Ran Out of Disk Space & Unable to Connect to the Master Partition to Drop Tables

ymonye · June 23, 2020, 2:27pm

Hi,

It appears one of our queries used more than expected data overnight, resulting in our hard drives nearly filling up in space. The database & nodes appear in a critical space according to the MemSQL Studio dashboard, and restarting those nodes via memsql-admin returns no luck.

Is there a way to connect to this node “offline” and drop tables while it’s in a critical state? The current hard disk if fairly large, as we’re unable to simply copy everything to an even larger RAID array. I don’t see any other unused files we could possibly delete, as 100% of this RAID array is dedicated to MemSQL.

Here’s the error I see when attempting to drop a table:

ERROR 1772 ER_DISTRIBUTED_PARTITION_MOVE_FAILED: Failed to find a master partition for db_data

adam · June 23, 2020, 2:40pm

Hi ymonye,

Which version of memsql are you running?

There are two things you can try to free up disk space.

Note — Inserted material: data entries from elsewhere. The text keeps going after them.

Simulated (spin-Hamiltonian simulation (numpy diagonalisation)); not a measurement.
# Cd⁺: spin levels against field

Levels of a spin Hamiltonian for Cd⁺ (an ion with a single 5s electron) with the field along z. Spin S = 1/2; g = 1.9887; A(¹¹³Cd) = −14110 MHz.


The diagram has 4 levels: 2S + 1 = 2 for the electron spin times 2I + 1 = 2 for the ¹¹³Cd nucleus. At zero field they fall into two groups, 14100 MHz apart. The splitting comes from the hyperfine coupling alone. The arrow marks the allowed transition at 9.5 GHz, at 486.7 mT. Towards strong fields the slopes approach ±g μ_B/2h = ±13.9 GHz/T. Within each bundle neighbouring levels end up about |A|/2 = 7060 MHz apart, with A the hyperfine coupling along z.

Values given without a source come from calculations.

If running MemSQL 7.0 or higher set snapshots_to_keep to 1 on all nodes. This should free up a bunch of disk space almost right away and hopefully allow you to delete some data. This doesn’t work in memsql 6.X.
Manually drop slave partitions via DROP PARTITION db_name:X on 'host':port . You’ll need to do this very carefully (don’t accidentally drop a master partition). You can see which hosts have slave partitions via select * from information_schema.distributed_partitions where ROLE='Slave';. You can restore the slave partitions via RESTORE REDUNDANCY when done freeing up some disk space.

ymonye · June 23, 2020, 4:26pm

I’m on 7.1.3. I will try the 1st, then second option, thanks

ymonye · June 23, 2020, 7:15pm

Is there an elegant way of setting the snapshots_to_keep variable to 1? I searched across the documentation online, only saw it referenced via the database call memsql> SHOW VARIABLES;

Thanks

adam · June 23, 2020, 7:32pm

I assume your using memsql tools and not ops? You can use this if so (ops has equivalent functionality if your using ops):

ymonye · June 23, 2020, 7:52pm

Thank you, that did the trick & I was able to restart the nodes to then delete the extra tables.

memsql-admin update-config --all --set-global --key "snapshots_to_keep" --value "1"

memsql-admin restart-node --all

ymonye · August 2, 2020, 9:57pm

Hi all,

I’m having this same problem again, only I’d created a new RowStore table and apparently filled it beyond my disk / RAM capacity with an “INSERT INTO <rowstore_table> SELECT * FROM <old_columnstore_table>” query.

I am on MemSQL 7.1.3, and this system absolutely refuses to come back online, and stuck in a recovering state.

It is showing as no tables exist, not good:

±-----------±-----------±----------±-----±--------------±-------------±--------±---------------±-------------------±-------------+
| MemSQL ID | Role | Host | Port | Process State | Connectable? | Version | Recovery State | Availability Group | Bind Address |
±-----------±-----------±----------±-----±--------------±-------------±--------±---------------±-------------------±-------------+
| 172BECC21C | Master | 127.0.0.1 | 3307 | Running | True | 7.1.3 | Online | | 0.0.0.0 |
| D783110BFB | Aggregator | 127.0.0.1 | 3308 | Running | True | 7.1.3 | Online | | 0.0.0.0 |
| 5014EE9650 | Leaf | 127.0.0.1 | 3309 | Running | True | 7.1.3 | Recovering | 1 | 0.0.0.0 |
±-----------±-----------±----------±-----±--------------±-------------±--------±---------------±-------------------±-------------+

ymonye · August 3, 2020, 9:52am

So I’m not sure if this database is unable to fully recover because I’d created a RowStore table that exceeded my available total RAM (is there a way I can directly delete this?), or because my database entered a corrupted state, which I’d hope not. This error did however start as soon as I’d attempted to copy an existing ColumnStore table into a new RowStore table using the "INSERT INTO <new_table> SELECT * FROM <old_table> command.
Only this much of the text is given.